Re: [bdi_unregister] 165a5e22fa INFO: task swapper:1 blocked for more than 120 seconds.

James Bottomley <jejb@xxxxxxxxxxxxxxxxxx> · Tue, 07 Mar 2017 08:10:29 -0800

On Tue, 2017-03-07 at 15:41 +0100, Jan Kara wrote:
> On Mon 06-03-17 09:25:42, James Bottomley wrote:
> > On Mon, 2017-03-06 at 17:13 +0100, Jan Kara wrote:
> > > On Mon 06-03-17 07:44:55, James Bottomley wrote:
> ...
> > > > > Sure. The call trace is:
> > > > > 
> > > > > [   41.919244] ------------[ cut here ]------------
> > > > > [   41.919263] WARNING: CPU: 4 PID: 2335 at
> > > > > drivers/scsi/sd.c:3332
> > > > > sd_shutdown+0x2f/0x100
> > > > > [   41.919268] Modules linked in: scsi_debug(+) netconsole 
> > > > > loop btrfs raid6_pq zlib_deflate lzo_compress xor
> > > > > [   41.919319] CPU: 4 PID: 2335 Comm: modprobe Not tainted 
> > > > > 4.11.0-rc1-xen+ #49
> > > > > [   41.919325] Hardware name: Bochs Bochs, BIOS Bochs
> > > > > 01/01/2011
> > > > > [   41.919331] Call Trace:
> > > > > [   41.919343]  dump_stack+0x8e/0xf0
> > > > > [   41.919354]  __warn+0x116/0x120
> > > > > [   41.919361]  warn_slowpath_null+0x1d/0x20
> > > > > [   41.919368]  sd_shutdown+0x2f/0x100
> > > > > [   41.919374]  sd_remove+0x70/0xd0
> > > > > 
> > > > > *** Here is the unexpected step I guess...
> > > > > 
> > > > > [   41.919383]  driver_probe_device+0xe0/0x4c0
> > > > 
> > > > Exactly.  It's this, I think
> > > > 
> > > > 	bool test_remove =
> > > > IS_ENABLED(CONFIG_DEBUG_TEST_DRIVER_REMOVE)
> > > > &&
> > > > 			   !drv->suppress_bind_attrs;
> > > > 
> > > > You have that config option set.
> > > 
> > > Yes - or better said 0-day testing has it set. Maybe that is not 
> > > a sane default for 0-day tests? The option is explicitely marked 
> > > as "unstable"... Fengguang?
> > > 
> > > > So the drivers base layer is calling ->remove after probe and
> > > > triggering the destruction of the queue.
> > > > 
> > > > What to do about this (apart from nuke such a stupid option) is
> > > > somewhat more problematic.
> > > 
> > > I guess this is between you and Greg :).
> > 
> > Nice try, sport ... you qualify just behind Dan in the "not my 
> > problem" olympic hurdles event.  I'm annoyed because there's no 
> > indication in the log that the driver add behaviour is radically 
> > altered, so I've been staring at the wrong code for weeks. 
> >  However, the unbind/rebind should work, so the real issue is that 
> > your bdi changes (or perhaps something else in block) have induced 
> > a regression in the unbinding of upper layer drivers.  If you're 
> > going to release the bdi in del_gendisk, you have to have some 
> > mechanism for re-acquiring it on re-probe (likely with the same 
> > name) otherwise rebind is broken for every block driver.
> 
> So my patch does not release bdi in del_gendisk(). Bdi has two
> initialization / destruction phases (similarly to request queue). You
> allocate and initialize bdi through bdi_init(), then you call
> bdi_register() to register it (which happens in device_add_disk()). 
> On shutdown you have to first call bdi_unregister() (used to be 
> called from blk_cleanup_queue(), my patch moved it to del_gendisk()). 
> After that the last reference to bdi may be dropped which does final 
> bdi destruction.
> 
> So do I understand correctly that SCSI may call device_add_disk(),
> del_gendisk() repeatedly for the same request queue?

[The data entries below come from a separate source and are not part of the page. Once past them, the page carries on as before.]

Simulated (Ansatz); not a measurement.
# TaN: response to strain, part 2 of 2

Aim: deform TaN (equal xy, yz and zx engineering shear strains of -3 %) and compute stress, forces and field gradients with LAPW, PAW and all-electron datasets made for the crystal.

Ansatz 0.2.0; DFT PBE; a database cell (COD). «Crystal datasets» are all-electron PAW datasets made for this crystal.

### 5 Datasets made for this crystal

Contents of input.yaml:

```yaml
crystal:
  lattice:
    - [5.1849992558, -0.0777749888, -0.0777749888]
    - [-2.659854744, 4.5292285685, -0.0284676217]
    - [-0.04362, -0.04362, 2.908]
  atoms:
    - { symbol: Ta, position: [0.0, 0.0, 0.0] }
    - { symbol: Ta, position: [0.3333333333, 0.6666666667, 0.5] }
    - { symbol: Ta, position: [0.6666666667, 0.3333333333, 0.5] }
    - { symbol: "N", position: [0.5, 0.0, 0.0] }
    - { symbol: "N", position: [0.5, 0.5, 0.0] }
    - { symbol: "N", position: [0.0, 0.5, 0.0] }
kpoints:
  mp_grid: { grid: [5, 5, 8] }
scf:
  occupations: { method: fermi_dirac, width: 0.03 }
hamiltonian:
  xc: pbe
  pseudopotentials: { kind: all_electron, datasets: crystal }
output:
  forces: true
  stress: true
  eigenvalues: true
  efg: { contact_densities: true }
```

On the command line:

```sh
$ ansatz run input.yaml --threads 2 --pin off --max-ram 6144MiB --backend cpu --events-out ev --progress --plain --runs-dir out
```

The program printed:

Yes.  The upper drivers (sd, sr, st and sg) follow a device model. 
 They can thus be bound and unbound many times during the lifetime of a
SCSI device.

>  If yes, then indeed I have a bug to fix... But gendisk seems to get 
> allocated from scratch on each probe so we don't call 
> device_add_disk(), del_gendisk() more times on the same disk, right?

Right, gendisk, being a generic representation of a disk is a property
of the upper layer drivers.  We actually cheat and use it in all of
them (including the apparent character ones, they use alloc_disk,
put_disk but not add_disk).  So it has to be freed when the driver is
unbound and reallocated when it is bound.  It's the fundamental entity
which embeds the SCSI upper layer driver lifetime.

> > The fact that the second rebind tried with a different name 
> > indicates that sd_devt_release wasn't called, so some vestige of 
> > the devt remains on the subsequent rebind.
> 
> Yep, I guess that's caused by Dan's patch (commit 0dba1314d4f8 now) 
> which calls put_disk_devt() only in blk_cleanup_queue() which, if I
> understood you correctly, does not get called during unbind-bind 
> cycle? In fact Dan's patch would end up leaking devt's because of 
> repeated device_add_disk() calls for the same request queue...

That's a bit unfortunate.

> > Here's the problem: the queue belongs to SCSI (the lower layer), so 
> > it's not going to change because it doesn't see the release.  The
> > gendisk and its allied stuff belongs to sd so it gets freed and re
> > -created for the same queue.  Something in block is very confused
> > when this happens.
> 
> Yep, I think the binding of request queue to different gendisks is
> something I or Dan did not expect.

OK, so I think we now understand why this is happening ... the question
is what we do about it?  Is it fixable or do we need to go back to
basics?  The fundamental property which got broken by these patches is
the idea of the separation of the lifecycles of the queue and the
gendisk.  The only requirement is that the queue must exist before the
gendisk is created and must be destroyed after it.  This doesn't forbid
there being many gendisk lifetimes over one queue lifetime and this is
what we rely on for the SCSI driver model.  We rarely get called on it
because unbind/rebind of a ULD is rarely done in production (it's
mostly a devtest thing).

James